Qt3 lawyers and other knowledgable fellows: help me out!

I’d imagine we’ll see more of these situations since states are all bankrupt from the housing bust. Pennsylvania has probably hired a few people specifically to go through all their old records and either try to collect or pass it on to another agency.

I got hit with unexpected document stamps tax here after adding my wife to the deed of my house. By law you owe a certain percentage of half the mortgage at that point. My lawyer said they haven’t bothered collecting it for years since it’s such a simple operation but without any cash the states have to do something!

They don’t need to go through records; from this thread apparently all they need is your name and address and Poof! you owe them x number of dollars. It’s ridiculous.

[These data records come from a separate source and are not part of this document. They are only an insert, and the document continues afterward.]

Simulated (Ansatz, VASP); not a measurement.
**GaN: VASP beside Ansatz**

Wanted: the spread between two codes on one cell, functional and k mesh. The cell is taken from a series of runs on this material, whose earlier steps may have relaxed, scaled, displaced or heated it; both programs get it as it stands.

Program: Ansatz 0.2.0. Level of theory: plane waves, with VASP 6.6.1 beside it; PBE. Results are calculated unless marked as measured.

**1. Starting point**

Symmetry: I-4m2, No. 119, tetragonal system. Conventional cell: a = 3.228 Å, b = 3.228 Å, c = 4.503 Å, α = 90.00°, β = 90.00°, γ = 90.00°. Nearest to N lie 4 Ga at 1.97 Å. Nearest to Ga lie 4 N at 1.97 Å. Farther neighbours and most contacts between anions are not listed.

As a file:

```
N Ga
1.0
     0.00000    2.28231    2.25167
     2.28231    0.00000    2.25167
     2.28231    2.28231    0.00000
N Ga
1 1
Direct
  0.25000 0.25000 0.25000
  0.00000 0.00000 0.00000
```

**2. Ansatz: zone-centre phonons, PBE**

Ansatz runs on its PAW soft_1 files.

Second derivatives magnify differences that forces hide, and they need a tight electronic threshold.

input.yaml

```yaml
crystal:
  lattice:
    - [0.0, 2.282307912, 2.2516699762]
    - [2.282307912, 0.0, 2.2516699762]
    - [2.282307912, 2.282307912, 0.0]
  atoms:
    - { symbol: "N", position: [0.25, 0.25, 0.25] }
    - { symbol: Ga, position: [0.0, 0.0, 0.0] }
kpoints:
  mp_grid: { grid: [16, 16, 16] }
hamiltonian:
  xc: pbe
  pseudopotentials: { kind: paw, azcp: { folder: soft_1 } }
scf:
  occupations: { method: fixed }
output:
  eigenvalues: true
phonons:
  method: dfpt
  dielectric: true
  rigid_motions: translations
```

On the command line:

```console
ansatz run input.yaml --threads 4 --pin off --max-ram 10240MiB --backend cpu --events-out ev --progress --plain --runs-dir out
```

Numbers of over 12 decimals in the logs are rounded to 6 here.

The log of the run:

Actually, this was forwarded to my new address by the post office, so you don’t even need that much.

OK, second example. I had a coworker from China who’d come over when he was 30. His English was very good, but he had no confidence in it, and one effect of this was that he was completely unable to deal with American bureaucracy. I often wrote him phone scripts to use when he had to call the gas company, our HMO, etc.

Some years before, he had been rear-ended while driving a rental car, and the car was totaled. He had rented the car with a credit card that gave free total insurance coverage for rentals, and the credit card company paid the car rental company in full without resistance. He kept receipts. No problem, right? Wrong.

A year later he gets a bill in the mail from a collection agency in California (he was in Chicago) demanding $14,000 for the destruction of a Dodge Neon. Puzzled, he ignores it. He gets another, then he starts getting calls. He sends copies of the receipts, and it goes away for a year. Then it resumes, same agency. He sends copies again. It goes away again.

So one day he comes into my office in a total panic and tells me this story while clutching a crappy dot matrix printout of the same bill from the same agency. I think about it and figure that they’re probably targeting him deliberately because of his name and green card — I’d heard reports of how such agencies target the very elderly to prey on their confusion.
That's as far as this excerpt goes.